In fiscal year 2021, the Group has participated in the European cash pooling of the Stanley Black & Decker Group with Bank of America, National Association, London, United Kingdom, and is jointly and severally liable with the other European participants for the cash pool liabilities of the remaining participants in the amount of their contribution under the cash pooling agreement.

The risk of a claim arising from joint and several liability is considered to be low, as there are no indications of a possible failure of the participating companies. In addition, there were no other contingencies to be reported in the balance sheet or disclosed in the notes on the balance sheet at the balance sheet date.

26 Related Parties

The Company and Group are availing of the exemption available under "Section 33 Related Party Disclosures" of FRS 102 from disclosing transactions entered into between wholly owned undertakings of the Group headed by DSBDH. The companies and groups other related parties, as defined by FRS 102, the nature of the relationship and the extent of the transaction are summarized below.

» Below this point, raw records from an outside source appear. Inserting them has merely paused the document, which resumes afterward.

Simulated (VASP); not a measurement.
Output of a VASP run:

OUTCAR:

Key management personal compensation

The key management of the group is determined to be its directors, the remuneration for whom is disclosed in note 5.

Directors

Details of directors of the company are given on page 1.

Their beneficial interests are given on page 4 and details of their remuneration are given in note 5.

27 Ultimate holding undertaking and holding undertaking of larger group

The Company's ultimate parent undertaking is Stanley Black & Decker Inc., New Britain, Connecticut, USA.

The largest group of which the Company is a member in for which group accounts are prepared is that headed by Stanley Black & Decker Inc., New Britain, Connecticut, USA.

The consolidated financial statements of this group are available to the public and may be obtained from the Directors of the Company.

28 Post balance sheet events

Overall, there were no significant events subsequent to the balance sheet date that would require adjustment to or disclosure in the financial statements.

In February 2022, a number of countries (including the US, UK and EU) imposed sanctions against certain entities and individuals in Russia as a result of the official recognition of the Donetsk People Republic and Lugansk People Republic by the Russian Federation. Announcements of potential additional sanctions have been made following military operations initiated by Russia against the Ukraine on 24 February 2022.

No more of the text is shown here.